AS/400 objects share similarities with objects in object-oriented programming, but there are differences as well. There are similarities in that when storage is allocated for something, that something is of a specific type, and only a specific set of programs are allowed to act upon that object. There are differences in that even though the AS/400 supports Java and C++, AS/400 objects cannot be inherited like the classes in those languages. Another difference is that the set of object types in OS/400 (the AS/400’s operating system) is fixed by IBM, and only IBM has the ability to create new ones.
Ownership of Objects
Each object is assigned an owner when it is created. The owner is either the user or the group profile that created the object. When the object is created, the owner is given all the object and data authorities to that object. If ownership of the object is given to another user profile, the original owner has the option to keep all the object and data authorities the same, or to remove all authority to the object. If the creating user has specified that the group profile should be the owner of the object, then all members of the group profile have authority to the object. If the owner of an object is a group profile, then any user assigned to the group may add, modify, or delete records in the object, assuming all data authorities are provided. This feature is helpful when data sharing is necessary.
The number of object types is huge and a small subset of them are available to users. The human readable form of the object type is always a three to six character mnemonic preceded by an asterisk. What follows is a short list of the more commonly used objects and their mnemonics:
- *LIB: Library (where everything below, except directories and stream files, is stored; libraries cannot exist within other libraries)
- *PGM: Program (for compiled languages: CL, RPG-IV, C, C++, COBOL, etc. and there are no interface restrictions between the languages).
- *MODULE: Module (linkable into a program from a compiled language above and here too there are no restrictions on linkability between languages).
- *SRVPGM: Service program (dynamic set of one or more modules, akin to a DLL file in Microsoft Windows).
- *BNDDIR: Binding directory (holds a list of modules and service programs and is used when creating programs).
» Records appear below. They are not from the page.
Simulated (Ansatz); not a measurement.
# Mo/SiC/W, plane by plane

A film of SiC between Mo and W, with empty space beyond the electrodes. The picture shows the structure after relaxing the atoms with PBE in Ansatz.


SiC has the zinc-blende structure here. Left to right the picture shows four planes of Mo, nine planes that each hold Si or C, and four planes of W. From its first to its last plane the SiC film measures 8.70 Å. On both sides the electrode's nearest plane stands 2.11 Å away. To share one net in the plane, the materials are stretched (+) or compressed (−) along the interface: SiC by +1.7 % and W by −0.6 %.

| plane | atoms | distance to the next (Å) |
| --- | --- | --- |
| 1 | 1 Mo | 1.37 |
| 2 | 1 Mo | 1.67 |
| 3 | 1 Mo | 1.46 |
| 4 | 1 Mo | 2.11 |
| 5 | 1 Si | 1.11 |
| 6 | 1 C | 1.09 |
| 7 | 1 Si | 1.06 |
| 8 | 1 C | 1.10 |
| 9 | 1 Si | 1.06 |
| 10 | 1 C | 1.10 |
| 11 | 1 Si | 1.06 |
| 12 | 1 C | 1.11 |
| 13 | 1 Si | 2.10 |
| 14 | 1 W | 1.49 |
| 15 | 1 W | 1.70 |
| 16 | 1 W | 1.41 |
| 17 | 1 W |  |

- *CMD: Command (an object used for calling programs that allows users to prompt for their parameters; can be created with the Command Definition language). See AS/400 Control Language for more information.
- *MENU: Menu (accessed with the GO command).
- *FILE: File (AS/400 files can be used for data, input/output devices, and source code, depending on sub type).
- *DTAARA: Data area (small bits of storage used to store tiny items of data for fast access).
- *DIR: Directory (part of the Integrated File System that is equivalent to Unix and Microsoft Windows hierarchical file systems).
- *STMF: Stream file (traditional file that would be familiar to most Unix and Microsoft Windows users and only stored in directories)
- *JRN & *JRNRCV: Journal and journal receiver (used to journal changes to files, data areas, and stream files).
- *USRPRF: (allows users to sign-on to the system).
- *JOBD: Job description (used when submitting/starting jobs).
- *SBSD: Subsystem description (used when starting subsystems; this is the place where user jobs run).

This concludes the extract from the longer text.